Work of God

John 6:29~
29 Jesus answered them, “This is God’s work: to believe in the one whom he has sent.”

This text is used in a number of ways that abuse it and really miss the point of what Jesus is saying here. It is not saying that faith is this meritorious work that saves. Nor is it the point that our faith is the product of Divine activity. Even though that is true, I think it misses what this text is saying. We force issues into this text and force it into the Works vs faith debate. We need to read it in the context of Jesus commanding these people to believe in him.

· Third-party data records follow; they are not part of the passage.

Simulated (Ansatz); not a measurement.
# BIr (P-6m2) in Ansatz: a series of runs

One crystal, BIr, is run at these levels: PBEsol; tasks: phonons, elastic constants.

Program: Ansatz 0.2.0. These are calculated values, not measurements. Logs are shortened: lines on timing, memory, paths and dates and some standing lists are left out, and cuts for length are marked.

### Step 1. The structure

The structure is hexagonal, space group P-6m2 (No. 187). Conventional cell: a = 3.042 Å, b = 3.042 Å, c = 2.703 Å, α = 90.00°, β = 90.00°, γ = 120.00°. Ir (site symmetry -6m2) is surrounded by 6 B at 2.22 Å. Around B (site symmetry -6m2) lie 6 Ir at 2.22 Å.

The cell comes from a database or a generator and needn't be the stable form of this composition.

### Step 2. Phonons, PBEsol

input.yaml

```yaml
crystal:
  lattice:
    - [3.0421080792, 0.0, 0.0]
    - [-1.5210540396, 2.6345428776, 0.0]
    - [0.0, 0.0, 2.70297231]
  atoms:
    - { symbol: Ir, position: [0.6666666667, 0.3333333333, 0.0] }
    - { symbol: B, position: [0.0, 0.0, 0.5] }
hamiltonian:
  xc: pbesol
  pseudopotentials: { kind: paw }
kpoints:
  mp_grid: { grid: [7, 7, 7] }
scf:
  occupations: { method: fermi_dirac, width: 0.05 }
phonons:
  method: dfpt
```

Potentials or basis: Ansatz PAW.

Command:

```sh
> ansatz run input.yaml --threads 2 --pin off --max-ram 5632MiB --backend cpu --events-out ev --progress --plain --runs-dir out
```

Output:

Jesus sets them straight: The work of God—i.e. what God requires—is faith. This is not faith in the abstract, an existential trust without a coherent object. Rather, they must believe in the one [God] has sent. Such language may reflect a specific Old Testament passage, such as Malachi 3:1 where God promises to send, in due time, the ‘messenger of the covenant’, but in fact the language is reminiscent of the entire ‘sentness’ theme in the Fourth Gospel. Jesus is supremely the one who reveals God to us, precisely because, unlike any other person, he has been in the courts of heaven and has been sent from there so that the world might be saved through him (e.g. 3:11–17). Faith, faith with proper Christological object, is what God requires, not ‘works’ in any modern sense of the term. And even the faith that we must exercise is the fruit of God’s activity (cf. notes on vv. 44, 65). Although the noun ‘faith’ is not used, this ‘work of God’ turns out to be nothing else than faith, making this ‘work of God’ diametrically opposed to what Paul means by ‘the works of the law’. As a result, the thought of the passage is almost indistinguishable from Paul: ‘For we maintain that a man is justified by faith apart from observing the law’ (Rom. 3:28).

Carson, D. A. (1991). The Gospel according to John (p. 285). Leicester, England; Grand Rapids, MI: Inter-Varsity Press; W.B. Eerdmans.

29 Jesus replaces their “works of God” with the singular “work of God.” But one thing is needful. And this one thing, he makes plain, is faith.81 They must believe82 on him (for the construction see on 1:12; the present tense here denotes the continuing attitude, not the once-for-all decision). In view of the controversy over faith and works reflected in the Epistle of James, it is interesting to find Jesus describing “work” as believing: God does not require that we pile up merits to obtain a heavenly credit. He requires that we trust him. The “work of God” means that which God requires of us. “There is a sense in which ‘to believe’ is to perform a work” (MacGregor). The object of faith is spoken of in terms of mission. Jesus is sent by the Father (“he” is emphatic83 — none less than he!), and this makes faith in him eminently reasonable.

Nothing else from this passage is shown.